The international Christian humanitarian organization World Vision has released a statement in response to the recent news that the Obama administration gave it money to help fund an al-Qaeda affiliate.
The National Review published a story on Wednesday that the Obama administration approved $200,000 in grant money to the Sudan-based Islamic Relief Agency, with World Vision as intermediary, even though the organization was listed as a terrorist affiliate in 2004.
"Despite this well-documented history, the U.S. Agency for International Development (USAID) in July 2014 awarded $723,405 to World Vision Inc., an international evangelical charity, to 'improve water, sanitation and hygiene and to increase food security in Sudan's Blue Nile state.' Of these funds, $200,000 was to be directed to a sub-grantee: ISRA," reported the publication.
"Obama-administration officials knowingly approved the transfer of taxpayer dollars to an al-Qaeda affiliate, and not an obscure one but an enormous international network that was often in the headlines."
In a Wednesday statement, the London-based World Vision explained that they were unaware of the terrorist designation for the group and that they took action once they were made aware of it.
"There are several Islamic Relief organisations operating around the world which are not blocked, and when we searched the blocked parties lists for 'Islamic Relief' in 'Sudan,' the searches produced no results," stated World Vision.

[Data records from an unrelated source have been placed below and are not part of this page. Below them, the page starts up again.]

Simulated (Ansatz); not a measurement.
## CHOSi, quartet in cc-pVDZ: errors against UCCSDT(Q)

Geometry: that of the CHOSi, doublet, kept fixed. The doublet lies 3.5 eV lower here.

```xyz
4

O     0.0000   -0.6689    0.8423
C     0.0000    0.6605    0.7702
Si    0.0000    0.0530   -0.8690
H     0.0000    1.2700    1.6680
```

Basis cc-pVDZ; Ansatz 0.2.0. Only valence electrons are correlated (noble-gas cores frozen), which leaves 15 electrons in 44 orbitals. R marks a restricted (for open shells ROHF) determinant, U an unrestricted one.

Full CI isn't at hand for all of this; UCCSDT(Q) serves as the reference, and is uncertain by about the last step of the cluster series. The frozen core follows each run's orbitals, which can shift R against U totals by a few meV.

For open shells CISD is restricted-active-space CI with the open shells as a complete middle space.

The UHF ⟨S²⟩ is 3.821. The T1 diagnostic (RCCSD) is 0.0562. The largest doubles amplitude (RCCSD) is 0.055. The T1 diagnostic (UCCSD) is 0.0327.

"In May 2014, when World Vision applied to renew our registration with [Treasury Department's Office of Foreign Assets Control] as a charity working in Sudan, we identified IRA as a sub-grantee in our application. OFAC approved the renewal in August 2014 without any comments or questions about IRA."
According to the charity organization and a USAID official quoted by National Review, World Vision informed OFAC in Nov. 2014 about their concerns that the Islamic Relief Agency in Sudan was terrorist affiliated and they severed their grant program with the al-Qaeda affiliate.
National Review wrote that World Vision then reached out to USAID in January 2015 to inquire about the funds for IRA's work, writing that it "had performed excellent work" and the delayed payment was "putting a significant strain" on World Vision's relationship with the Sudanese government. There were efforts by some Sudanese officials to expel World Vision from the country, possibly due to the lack of payment, National Review noted.
The Obama administration then authorized the funds in May 2015.
World Vision's statement said, "In January 2015, OFAC responded that IRA in Sudan 'appears to be the same entity' as the one on OFAC's blocked parties list. The sub-grant by then had expired, it was not renewed, and we discontinued any future collaboration with IRA."
"World Vision has robust controls and screening processes in place and condemns any diversion of aid funding and strongly condemn any act of terrorism or support for those activities. We have no evidence that any of our funds have been used for anything other than urgent humanitarian work."